Tuesday, April 10, 2007

Watching the right at Left, Right and Center

I don't listen to all that many podcasts yet, but one of my favorites so far is public radio's Left, Right and Center, where people from the three viewpoints review the week's news. Unfortunately, Tony Blankley on the right, although usually reality-based, got away uncorrected with two wrong statements in the last episodes.

On the April 6th episode, Blankley said he needed to give some "factual corrections" to Bob Scheer's defense of Nancy Pelosi for her trip to Syria. One such correction was that Bush told Pelosi not to go. The problem is that Bush didn't tell her any such thing. He knew of her plans to go and raised no objection until after she was there.

On March 30th, Blankley said Bush loyalist Monica Goodling had the right to plead the Fifth Amendment and avoid testifying because hostile questioners will deny that her truthful answers are in fact truthful, and get her prosecuted for perjury. First, Blankley ignores the fact that Congress can't prosecute anybody - a federal branch prosecutor would have to be convinced to bring an indictment. More important though, is that Blankley is almost certainly wrong about this as a reason to take the Fifth. No court has ever accepted a "perjury trap" justification for refusing to testify:

A few courts have discussed the theoretical possibility that there is some kind of "perjury trap" defense that might apply when a witness is hauled before a tribunal just to see if the witness can be tricked into comitting perjury. Courts have hinted that setting such a perjury trap might violate the Due Process clause. However, I don't think any court has ever actually found a perjury trap; courts invariably find a government interest that allows the testimony, and generally do not need to reach whether such a defense exists. See, e.g., Wheel v. Robinson, 34 F.3d 60, 67-68 (2d Cir. 1994).

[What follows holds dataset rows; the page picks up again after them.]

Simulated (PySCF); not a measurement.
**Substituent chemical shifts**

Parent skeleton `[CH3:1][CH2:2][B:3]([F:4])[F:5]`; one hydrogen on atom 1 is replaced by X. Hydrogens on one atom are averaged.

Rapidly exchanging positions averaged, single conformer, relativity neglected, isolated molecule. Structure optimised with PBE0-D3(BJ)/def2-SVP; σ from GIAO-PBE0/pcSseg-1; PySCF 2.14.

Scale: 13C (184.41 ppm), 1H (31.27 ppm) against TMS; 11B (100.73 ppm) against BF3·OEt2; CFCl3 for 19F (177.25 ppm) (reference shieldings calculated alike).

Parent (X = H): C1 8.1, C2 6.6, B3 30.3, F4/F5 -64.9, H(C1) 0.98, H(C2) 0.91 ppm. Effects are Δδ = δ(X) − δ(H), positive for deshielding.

The same (conservative) blogger notes later that even truthful statements related to past false testimony may not be enough to allow taking the Fifth - the test in that situation is fact-sensitive. Goodling's asserted reason is less strong, and not fact-sensitive - anyone asserting potential hostile questioning could make a similar claim or even stronger claim than her. Most hostile questioners would be actual prosecutors who, unlike Congress, can bring perjury indictments. The Fifth Amendment exception would swallow up the rule.

Too bad that Blankley wasn't challenged, but he also needs to get his facts straight. And considering that Blankley's relationship to normal right-wing radio is like Aristotle's Academy to this blog, he has to set a higher bar.